Balancing the Books – Create Wealth Through Opportunity

Jack Bloom MPL

DA Gauteng Caucus Leader

Redistribution of wealth is a common call in South Africa.

It’s understandable because of our history where one section of the population was privileged under apartheid.

So differences in wealth still largely coincide with race, although this is blurring over time.

Statistics show that South Africa is one of the most unequal countries in the world.

According to a recent World Bank report, the top 10% of the population accounted for 58% of South Africa’s income.

The bottom 10% accounted for just 0.5% of income, and the bottom 50% less than 8 percent.

This leads to calls to take from the rich to give to the poor.

Taxation is the main method to achieve this in modern states.

There are close to six million registered individual taxpayers in South Africa, but the real number is much lower.

Many don’t submit returns because they don’t have income, and low-income earners pay minimal tax.
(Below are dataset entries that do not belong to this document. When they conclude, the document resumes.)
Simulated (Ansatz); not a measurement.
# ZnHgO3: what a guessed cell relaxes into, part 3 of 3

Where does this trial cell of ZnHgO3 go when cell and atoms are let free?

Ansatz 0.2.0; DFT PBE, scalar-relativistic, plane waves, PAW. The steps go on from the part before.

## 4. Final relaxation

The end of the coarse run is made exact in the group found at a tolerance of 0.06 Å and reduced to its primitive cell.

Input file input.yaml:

It is estimated that about 2.1 million taxpayers pay 92% of all income tax and 1.4 million pay 82% of all income tax.

They also pay in one way or another the lion’s share of other taxes that fund the state, including VAT and company tax.

So there is already a large amount of redistribution of income from a small pool of richer people to poorer people.

If tax rates were raised further it wouldn’t necessarily raise more income.

Tax avoidance would increase, and more wealth would be shifted out of the country, including by emigration.

The gripe of many middle-class taxpayers is that they get few services for their money. Hence they pay for private health, education and security.

Increasing company tax would also be counter-productive. It would discourage job-creating investment, and extra tax costs would be passed on to consumers.

There is actually a good argument for lowering tax rates, especially for small businesses.

Companies with fewer than 50 workers account for 68% of employment in South Africa.

Most new job creation will come through small firms, not the large established companies.

Small and medium enterprises created 80% of new jobs in America in the past ten years. In India, the figure is 90 percent.

Boosting small businesses would help overcome the huge divide in South Africa between the employed and the unemployed.

Our focus should be on broad-based growth that will be a rising tide to lift all boats.

This is far better than the schemes in which redistribution occurs in a stagnant or shrinking wealth pool.

Large-scale nationalisation will merely enrich the politically-connected, leaving the poor even worse off as job-creating investors flee.

Black Economic Empowerment schemes as presently designed also lead easily to elite capture that harms the poor.

Hence ANC secretary-general Gwede Mantashe’s outburst against BEE companies to stop using the state as their “cash cow” by providing poor-quality goods at inflated prices.

He gave the example of a school costing R20 million instead of between R5m and R10m in the private sector.

In Limpopo, forensic auditors found a company that charged a provincial government department R500 for a broom.

Let’s avoid these rip-offs and help those who really need help through broad-based opportunities to create extra wealth for all.